You know that family has two children and at least one of these is a daughter. Now suppose that you ring the doorbell and a daughter opens the door. Assuming that each of the two children answer the doorbell with equal probability what is the probability you now assign to the family having two daughters?
A: family has two daughters; B : family has one daughter; C : daughter opens the door
$P(C/A) = 1$
$P(C/B) = \frac 1 2$
$P(A/C) = \frac 1 {1+ \frac 1 2} = \frac 2 3 $
Is this correct ?
It looks like you are trying to apply Bayes' theorem which tells us that
$\displaystyle P(A|C) = \frac {P(C|A)P(A)}{P(C)}$
where event A is "family has two daughters given that the family has two children and at least one daughter" and event C is "a daughter answers the door given that the family has two children and at least one daughter".
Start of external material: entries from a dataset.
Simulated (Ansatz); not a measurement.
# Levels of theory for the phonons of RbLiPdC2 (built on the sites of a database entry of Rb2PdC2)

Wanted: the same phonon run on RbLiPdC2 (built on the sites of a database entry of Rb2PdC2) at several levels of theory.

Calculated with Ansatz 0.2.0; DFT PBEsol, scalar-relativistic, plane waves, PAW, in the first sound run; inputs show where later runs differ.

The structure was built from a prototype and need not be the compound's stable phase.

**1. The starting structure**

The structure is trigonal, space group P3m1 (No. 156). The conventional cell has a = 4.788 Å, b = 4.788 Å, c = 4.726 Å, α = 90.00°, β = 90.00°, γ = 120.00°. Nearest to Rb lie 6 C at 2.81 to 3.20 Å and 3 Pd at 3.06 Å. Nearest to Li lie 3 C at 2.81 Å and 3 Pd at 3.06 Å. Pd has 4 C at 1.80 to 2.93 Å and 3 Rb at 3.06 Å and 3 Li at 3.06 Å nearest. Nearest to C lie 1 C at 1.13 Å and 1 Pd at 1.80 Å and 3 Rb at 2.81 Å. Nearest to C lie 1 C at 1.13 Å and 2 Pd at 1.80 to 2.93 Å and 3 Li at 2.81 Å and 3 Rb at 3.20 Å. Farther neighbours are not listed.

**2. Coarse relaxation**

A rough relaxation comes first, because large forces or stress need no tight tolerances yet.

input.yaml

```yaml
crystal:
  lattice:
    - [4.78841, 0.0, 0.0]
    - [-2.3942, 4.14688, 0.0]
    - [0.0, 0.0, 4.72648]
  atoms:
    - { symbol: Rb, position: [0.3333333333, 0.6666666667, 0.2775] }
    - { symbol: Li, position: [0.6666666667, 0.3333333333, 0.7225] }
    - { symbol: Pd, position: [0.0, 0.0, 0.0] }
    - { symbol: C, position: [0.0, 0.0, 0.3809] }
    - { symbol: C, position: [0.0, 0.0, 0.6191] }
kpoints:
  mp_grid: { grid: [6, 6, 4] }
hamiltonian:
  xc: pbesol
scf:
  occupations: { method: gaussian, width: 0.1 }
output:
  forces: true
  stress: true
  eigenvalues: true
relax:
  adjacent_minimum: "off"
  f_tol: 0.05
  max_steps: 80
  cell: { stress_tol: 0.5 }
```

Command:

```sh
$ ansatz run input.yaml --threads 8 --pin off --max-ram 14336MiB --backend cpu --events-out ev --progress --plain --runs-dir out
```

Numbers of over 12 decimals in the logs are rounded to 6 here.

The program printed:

You know that $P(C|A)=1$ and $P(A) = \frac 1 3$. If $\lnot A$ (which I think you are calling B) then the family has one son and one daughter, so $P(C|\lnot A) = \frac 1 2$ (this is where we use the information that one of the children will answer the door, and each child is equally likely to answer the door). So we can find $P(C)$ as follows
$\displaystyle P(C) = P(C|A)P(A) + P(C|\lnot A)P(\lnot A) = \frac 1 3 + \frac 1 3 = \frac 2 3$
which gives us
$\displaystyle P(A|C) = \frac 1 3 \times \frac 3 2 = \frac 1 2$
Another way to see this is as follows. There are two scenarios in which a daughter answers the door:
Since these two scenarios are equally likely, the probability that we have scenario 1 is $\frac 1 2$.